I take a couple of days away from The Glow Up, and look at what happens: Megan Thee Stallion attempts to brand “hot girl summer,” a white woman loses her edges by laying claim to the invention of the hair bonnet, and earlier this week, Vogue Editor-in-Chief Anna Wintour blessed us all with a high fashion tutorial in political shade.
The woman who inspired The Devil Wears Prada’s epically savage (albeit fictional) Miranda Priestly has clearly not lost her edge, as evidenced during a recent interview on The Economist’s podcast. After Wintour mentioned that she really felt it important that Vogue “support women who are leading change in this country” the conversation turned decidedly political when interviewer Anne McElvoy brought up the Trumps’ fashion sense.
“[I]n looking, there is something so visual about the Trumps,” McElvoy ventured. “His sort of ill-fitting suits and the strange trousers and red baseball cap...almost deliberately off-trend...in a way that might echo with the base.”
“Melania, put together in a much more put-together way,” McElvoy continued, “I think [she] very consciously wanted to see herself as an ambassador...of transatlantic fashion. I mean, do you value that? Or would you rather just stay away from the Trumps?” she pointedly asked Wintour.
In an expertly styled deflection, Wintour cooly responded, “Well, I think first lady Michelle Obama was really so incredible in every decision she made about fashion. She supported young American designers; she supported designers, indeed, from all over the world. She was the best ambassador that this country could possibly have, in many ways, obviously way beyond fashion...”
“But she’s not the first lady now,” McElvoy interjected. “What about the one you have now?”

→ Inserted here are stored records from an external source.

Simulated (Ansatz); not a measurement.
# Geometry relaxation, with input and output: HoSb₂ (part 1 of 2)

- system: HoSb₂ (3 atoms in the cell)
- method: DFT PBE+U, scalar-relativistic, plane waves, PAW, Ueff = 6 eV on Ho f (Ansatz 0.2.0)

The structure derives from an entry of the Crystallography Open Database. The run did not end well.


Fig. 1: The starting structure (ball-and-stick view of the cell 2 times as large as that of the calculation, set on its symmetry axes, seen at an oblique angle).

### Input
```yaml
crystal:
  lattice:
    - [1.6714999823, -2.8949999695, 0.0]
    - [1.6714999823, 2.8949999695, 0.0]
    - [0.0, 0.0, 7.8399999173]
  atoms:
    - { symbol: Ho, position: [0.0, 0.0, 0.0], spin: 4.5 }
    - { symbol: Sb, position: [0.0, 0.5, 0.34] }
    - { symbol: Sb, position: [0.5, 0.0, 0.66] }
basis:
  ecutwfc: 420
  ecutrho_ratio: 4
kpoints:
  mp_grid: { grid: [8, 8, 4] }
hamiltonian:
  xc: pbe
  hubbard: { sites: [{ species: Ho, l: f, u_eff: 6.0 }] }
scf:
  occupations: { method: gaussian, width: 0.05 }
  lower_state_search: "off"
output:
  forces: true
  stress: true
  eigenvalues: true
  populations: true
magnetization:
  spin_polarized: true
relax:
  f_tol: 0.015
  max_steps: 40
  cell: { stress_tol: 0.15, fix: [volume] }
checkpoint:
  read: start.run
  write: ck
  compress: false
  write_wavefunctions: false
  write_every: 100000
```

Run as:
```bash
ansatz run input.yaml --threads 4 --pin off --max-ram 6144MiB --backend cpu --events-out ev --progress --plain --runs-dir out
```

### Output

“...and for me, [Mrs. Obama] is the example I admire,” Wintour continued without missing a beat—or deigning to acknowledge Melania Trump by name, despite featuring Trump on Vogue’s cover in 2005, as she prepared to marry Donald Trump. For comparison’s sake, Michelle Obama has thus far scored three Vogue covers, all during her eight-year tenure as first lady (in 2009, 2013 and 2016). As a now-bestselling author, perhaps there are more to come?
But clearly, there is a reason we so often see Wintour wearing sunglasses (even indoors), because oh, the haute couture shade of it all. And while this doesn’t mean we’ll be mailing Wintour engraved invites to the cookout, I must admit to feeling no small amount of glee in learning that just like us, Wintour still considers Michelle Obama the only first lady who matters.